The US government is demanding scrutiny of Southwest Airlines as to why it lagged behind other airlines in recovering from the impact of the winter storm that swept through the nation.
The airline called off over 12,000 flights around the Christmas holiday weekend in the aftermath of the storm.
This disruption continued for Southwest Airlines even when other airlines rebounded from the calamity’s impact.
As per tracking platform FlightAware, of the nearly 3,200 flights scrubbed for 27 December, almost 2,691 were Southwest flights.
The carrier cancelled 2,500 flights for Wednesday and around 1,400 flights for Thursday, stated AP News.
In order to recover, it is looking to fly only a third of its schedule for the “next several days”.
In a video statement, Southwest Airlines CEO Bob Jordan said: “Our network is highly complex and the operation of the airline counts on all the pieces, especially aircraft and crews remaining in motion to where they’re planned to go.
“With our large fleet of airplanes and flight crews out of position in dozens of locations. And after days of trying to operate as much of our full schedule across the busy holiday weekend, we reached a decision point to significantly reduce our flying to catch up.”
Jordan also highlighted on the carrier’s need to “double down” on plans to upgrade systems for extreme scenarios.

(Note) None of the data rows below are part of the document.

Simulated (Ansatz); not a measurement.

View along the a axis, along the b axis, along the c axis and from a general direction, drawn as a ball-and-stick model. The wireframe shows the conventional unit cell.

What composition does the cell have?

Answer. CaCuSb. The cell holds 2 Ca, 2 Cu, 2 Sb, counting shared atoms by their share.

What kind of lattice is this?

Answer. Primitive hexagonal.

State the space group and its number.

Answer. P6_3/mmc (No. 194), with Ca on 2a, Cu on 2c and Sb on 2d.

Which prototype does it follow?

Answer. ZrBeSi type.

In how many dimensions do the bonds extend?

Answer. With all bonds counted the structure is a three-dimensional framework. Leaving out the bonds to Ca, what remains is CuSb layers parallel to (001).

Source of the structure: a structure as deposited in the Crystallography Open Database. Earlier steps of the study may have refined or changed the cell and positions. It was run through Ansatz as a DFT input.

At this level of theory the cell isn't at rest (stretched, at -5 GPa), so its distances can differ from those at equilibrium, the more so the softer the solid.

Apologising for the chaos, he said that the airline hopes to be on track before next week.
Meanwhile, US Transportation Secretary Pete Buttigieg called this a complete meltdown of the airline’s systems, adding that his department will hold the carrier accountable.
In a CNN interview, Buttigieg said: “I made clear that our department will be holding them accountable for their responsibilities to customers, both to get them through this situation and to make sure that this can’t happen again.”
Buttigieg added that his department would look into the factors leading to the widespread cancellations, and whether the airline was complying with its legal obligations.
TWU Local 556, Southwest Airlines’ flight attendants union reiterated this disappointment, saying that the carrier failed its staff due to its refusal to upgrade operations.
“While Southwest COO Andrew Watterson admitted its current systems are “overmatched” by Winter Storm Elliott, the union points to years of neglect in securing and implementing technology that would make the difference for flight crews, employees and also customers,” the union said.